Kilpatrick Brothers, Inc., Appellant-cross-appellee, v. International Business Machines Corporation, Appellee-cross-appellant, 464 F.2d 1080 (10th Cir. 1969)Annotate this Case
July 19, 1972.
Richard L. Bohanon, Oklahoma City, Okl. (Bohanon & Barth, Oklahoma City, Okl., of counsel, on the brief), for appellant-cross-appellee.
Andrew M. Coats of Crowe, Dunlevy, Thweatt, Swinford, Johnson & Burdick, Oklahoma City, Okl. (Bruce H. Johnson, of Crowe, Dunlevy, Thweatt, Swinford, Johnson & Burdick, Oklahoma City, Okl., on the brief), for appellee-cross-appellant.
Before LEWIS, Chief Judge, DOYLE, Circuit Judge, and WINNER, District Judge.
WILLIAM E. DOYLE, Circuit Judge.
In this collection controversy there is involved a lease of a computer unit and attendant equipment and service composing together a complete data processing system. Plaintiff-appellee I.B.M. obtained summary judgment in the amount of $35,599.94.
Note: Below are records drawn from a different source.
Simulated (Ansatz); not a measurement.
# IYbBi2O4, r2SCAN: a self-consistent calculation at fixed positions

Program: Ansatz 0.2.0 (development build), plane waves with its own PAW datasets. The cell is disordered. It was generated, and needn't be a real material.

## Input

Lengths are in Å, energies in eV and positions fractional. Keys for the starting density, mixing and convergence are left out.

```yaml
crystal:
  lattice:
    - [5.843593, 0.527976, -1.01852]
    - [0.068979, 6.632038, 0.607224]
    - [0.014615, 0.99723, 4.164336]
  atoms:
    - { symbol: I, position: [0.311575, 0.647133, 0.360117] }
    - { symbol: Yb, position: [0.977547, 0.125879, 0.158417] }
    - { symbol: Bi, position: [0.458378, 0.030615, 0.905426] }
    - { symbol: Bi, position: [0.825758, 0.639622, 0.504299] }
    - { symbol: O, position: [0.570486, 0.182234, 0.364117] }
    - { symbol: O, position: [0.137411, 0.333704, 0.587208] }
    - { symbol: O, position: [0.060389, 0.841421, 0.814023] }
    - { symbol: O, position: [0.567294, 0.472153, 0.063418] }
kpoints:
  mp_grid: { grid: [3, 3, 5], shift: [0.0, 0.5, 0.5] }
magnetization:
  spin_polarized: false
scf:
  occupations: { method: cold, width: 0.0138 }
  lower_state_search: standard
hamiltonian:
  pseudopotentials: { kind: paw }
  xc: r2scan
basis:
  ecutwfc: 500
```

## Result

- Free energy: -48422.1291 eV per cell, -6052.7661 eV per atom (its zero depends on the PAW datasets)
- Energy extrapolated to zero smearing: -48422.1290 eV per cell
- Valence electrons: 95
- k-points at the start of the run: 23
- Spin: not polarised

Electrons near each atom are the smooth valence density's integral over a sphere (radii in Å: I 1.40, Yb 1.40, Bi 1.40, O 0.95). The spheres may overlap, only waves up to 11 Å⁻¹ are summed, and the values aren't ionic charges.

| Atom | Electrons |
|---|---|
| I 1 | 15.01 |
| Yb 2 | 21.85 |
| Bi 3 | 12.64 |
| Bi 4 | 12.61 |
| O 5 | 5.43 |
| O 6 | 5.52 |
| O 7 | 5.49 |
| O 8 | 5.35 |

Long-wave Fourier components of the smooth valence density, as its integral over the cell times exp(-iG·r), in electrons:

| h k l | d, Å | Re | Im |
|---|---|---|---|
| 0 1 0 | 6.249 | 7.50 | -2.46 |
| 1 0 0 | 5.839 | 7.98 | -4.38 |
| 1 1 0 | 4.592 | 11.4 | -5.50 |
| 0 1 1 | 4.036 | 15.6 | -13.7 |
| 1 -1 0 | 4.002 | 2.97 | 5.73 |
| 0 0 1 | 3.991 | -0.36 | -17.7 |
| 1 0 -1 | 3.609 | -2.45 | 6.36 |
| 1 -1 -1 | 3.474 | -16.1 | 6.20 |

I.B.M.'s cross-appeal challenges the District Court's refusal to award attorney's fees based on its decision that such action was not authorized by the Oklahoma statute relied on. The court found that the sum of $9,170.00 would be reasonable.
Defendant-appellant's contentions here are:
1. That the actual agreement was different than the writing in that there was no intention that appellant Kilpatrick Brothers should be bound; that the intention was that a new corporation was to be formed and that I.B.M. was to look to it for payment.
2. That defendant-appellant made a mistake in that it did not believe that its signature on the writing was binding on it.
3. That the party who signed the contract, Charles Neale, was not authorized to do so.
One William Kilpatrick was shown to have owned 97 percent of the shares of appellant, Kilpatrick Brothers, Inc. The Treasurer of this company was Charles R. Neale who signed the contract for computer services to be furnished by I.B.M. At the time of the signing of this contract, Kilpatrick and Neale intended to form a data processing company known as Ramtec, Inc., and in fact did form it about one month subsequent to the execution of the contract. Neale was President and William Kilpatrick was Secretary of the newly formed company. Ramtec, Inc. was located on the same premises as Kilpatrick Brothers, and William Kilpatrick owned all of the Ramtec shares.
The contract, which is dated April 30, 1969, was signed by Charles Neale as Treasurer of Kilpatrick Brothers. After this the computer and other equipment were delivered, and statements were sent to Kilpatrick Brothers each month during the continuation of the contract. For several months while the contract was in force the equipment was subleased to Teleprocessing Computer Corporation of America. William Kilpatrick signed this as President, and it recited that Kilpatrick Brothers had entered into an agreement with I.B.M. Under this latter arrangement Kilpatrick Brothers received and negotiated four checks in the amount of $7,300.00 each from Teleprocessing. Needless to say, the checks were not remitted to I.B.M.
We have examined the record and are unable to discover any merit in the position of defendant-appellant that there was no intention that Kilpatrick Brothers was to be bound. The evidence shows that I.B.M. required a responsible promisor and would not have entered into the agreement had it not been for the presence of Kilpatrick Brothers, Inc. as the responsible signer.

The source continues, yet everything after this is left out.